Sugar: This pickle is sweetened with sugar. If you want you can use jaggery instead, or you can use a mix of both.
Other Ingredients: In addition to the above you’ll also need standard white salt, black salt, turmeric powder, Kashmiri red chili powder, and roasted cumin powder. You can adjust the amount of spices as per your taste.
Aam ka Chunda
Equipment
Ingredients
- 1/2 Kg Mango
- 1/4 tsp Turmeric Powder
- 1/2 tbsp Salt
- 1/2 tsp Black Salt
- 1/2 kg Sugar
- 1/2 tsp Roasted Cumin Powder
- 1/2 tbsp Kashmiri Lal Mirch Powder
Instructions
- Firstly peel, wash and grate raw mango.
- Add turmeric powder, salt, and black salt. Give it a nice mix.
- Now add sugar to it, mix well.
- Set this mixture aside for 15 minutes or until the sugar get's dissolved.

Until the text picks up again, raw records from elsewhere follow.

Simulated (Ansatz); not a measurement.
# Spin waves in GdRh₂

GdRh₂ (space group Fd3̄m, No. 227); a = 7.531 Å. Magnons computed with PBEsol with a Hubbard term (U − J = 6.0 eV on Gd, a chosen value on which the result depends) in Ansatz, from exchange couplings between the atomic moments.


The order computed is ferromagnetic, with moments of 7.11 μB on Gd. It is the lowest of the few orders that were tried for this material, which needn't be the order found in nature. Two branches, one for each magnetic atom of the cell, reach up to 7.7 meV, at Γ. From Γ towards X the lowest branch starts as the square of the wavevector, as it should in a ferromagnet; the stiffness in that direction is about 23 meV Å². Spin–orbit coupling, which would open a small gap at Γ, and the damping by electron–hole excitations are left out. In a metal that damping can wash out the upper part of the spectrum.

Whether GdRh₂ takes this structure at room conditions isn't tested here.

- Now cook on low flame till you get one tar chasni, keep stirring occasionally.
- Once done, switch off the flame, and let it come to the room temperature.
- Now add chili powder and cumin powder. Mix well.
- Aam Chundi is ready to serve.
Nutrition
Frequently Asked Question About this Recipe:
Is there any difference between aam ka chunda and keri no chundo?
No, they are the same! Aam ka chunda is the Hindi name, while keri no chundo is the Gujarati name. Both refer to a sweet mango pickle made with raw mango and sugar.
Can I make aam ka chunda without cooking?
Yes! Traditionally, mango chunda was made by sun-maturing the mango and sugar mix over 8–10 days. However, you can also make a quick version by gently cooking it on low heat until the sugar melts and forms a syrup.
How long can I store sweet mango pickle like chunda?
If stored properly in a clean, dry jar, aam ka chunda can last up to a year. Just make sure no moisture enters the jar, and always use a dry spoon.
What should I do if sugar crystals form in my chunda?
If sugar crystals form, don’t worry! Just warm the chunda slightly on low heat. Stir until the crystals dissolve, then cool and store it again.
Can I reduce the sugar in this recipe?
You can reduce it slightly, but sugar also acts as a preservative. Reducing it too much might affect shelf life and taste.
My Recommended Product:
If you make achar or preserves often—like this aam ka chunda—I highly recommend using a ceramic airtight bharani for storage.
It keeps the chunda fresh for months, protects it from moisture, and adds a traditional touch to your kitchen. Plus, it’s easy to clean and doesn’t absorb smell or stains like plastic.
I use this airtight bharani at home and it works beautifully.
You can even check out my PAGE on Amazon, where you will find my favorite kitchen tools, Appliances, Accessories, and more HERE.
Disclosure: Bear in mind that some of the links in this post are affiliate links and if you go through them to make a purchase I will earn a small commission. Keep in mind that I link these companies and their products because of their quality and not because of the commission I receive from your purchases. I am an independent blogger and the reviews are done based on my own opinions. The decision is yours, and whether or not you decide to buy something is completely up to you.
- Hand Painted Studio Pottery Blue Airtight Ceramic Jar with Wooden Lid is hand crafted and hand painted by skilled artisans in Indian rural regions. The design and shade make it a eye catching dining accessory for your home.
- Color - Blue | Material -Ceramic| Care Instructions - Microwave and Dishwasher Safe ( without wooden lids)
- Set Contents - 1 Ceramic jar | Capacity - 1000 ML; Suitable for Pickles, chutneys, Cookies, Dry fruits etc.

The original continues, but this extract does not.